Wikipedia tests edit moderation

If you ever needed to argue about what the most powerful aspect of Wikipedia is, you'd probably cite the ability for anyone to edit it. The anonymous editing with relatively few restrictions has helped make the site a worldwide success. Above all, the greatest strength of Wikipedia is its users. Does the strength need to be curbed? Some of the people responsible for maintaining Wikipedia think so, and are considering limiting anonymous editing on the site.

The reasons are obvious. They want to avoid situations in which false or misleading information is posted by anonymous users, whether due to malicious intent or not. The new editorial process, currently in pilot through the German Wikipedia site, would queue edits for approval by a trusted editor. This system would still allow anyone to submit an edit, even anonymously, but it would require approval before it would actually be posted. “Trusted” editors would be able to submit content instantly.

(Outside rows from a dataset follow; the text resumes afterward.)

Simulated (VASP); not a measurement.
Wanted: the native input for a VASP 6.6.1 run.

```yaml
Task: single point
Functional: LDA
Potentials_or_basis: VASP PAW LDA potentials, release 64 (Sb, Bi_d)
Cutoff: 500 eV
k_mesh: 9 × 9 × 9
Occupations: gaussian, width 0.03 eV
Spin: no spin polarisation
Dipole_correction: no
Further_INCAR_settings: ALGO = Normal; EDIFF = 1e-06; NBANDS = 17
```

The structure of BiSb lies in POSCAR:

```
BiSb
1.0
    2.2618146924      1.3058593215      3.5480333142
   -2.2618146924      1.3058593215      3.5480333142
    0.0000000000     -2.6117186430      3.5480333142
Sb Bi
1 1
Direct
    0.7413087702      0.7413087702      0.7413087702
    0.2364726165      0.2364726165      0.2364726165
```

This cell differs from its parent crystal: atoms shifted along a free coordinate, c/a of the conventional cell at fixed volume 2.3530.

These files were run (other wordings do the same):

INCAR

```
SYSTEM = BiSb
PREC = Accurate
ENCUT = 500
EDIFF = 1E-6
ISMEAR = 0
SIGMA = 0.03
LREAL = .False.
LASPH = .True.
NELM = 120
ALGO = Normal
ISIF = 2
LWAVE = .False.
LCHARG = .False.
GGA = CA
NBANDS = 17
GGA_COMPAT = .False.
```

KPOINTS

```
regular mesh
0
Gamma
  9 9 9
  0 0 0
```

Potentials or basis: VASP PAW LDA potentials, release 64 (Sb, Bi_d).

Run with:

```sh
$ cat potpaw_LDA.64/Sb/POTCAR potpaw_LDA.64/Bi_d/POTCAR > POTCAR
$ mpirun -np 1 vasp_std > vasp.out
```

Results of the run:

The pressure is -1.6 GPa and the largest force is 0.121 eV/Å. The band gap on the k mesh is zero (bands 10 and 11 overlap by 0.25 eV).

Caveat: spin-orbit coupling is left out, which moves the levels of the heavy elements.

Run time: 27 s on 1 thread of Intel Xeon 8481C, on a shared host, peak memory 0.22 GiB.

There are of course flaws to that system. It can take days or even weeks before a change is approved, which can be a big concern when you have multiple people contributing to an article. Then you also have the issue of the sheer number of edits overwhelming those who approve the edits. Because of that, Wikipedia is asking for input for other solutions. Ultimately this boils down to a lack of trust. If Wikipedia wants to become a more trustworthy source of information, one that people can rely upon, it'll need some sort of sanity checking system in place. Can they accomplish this through moderation, or is a more complex solution needed?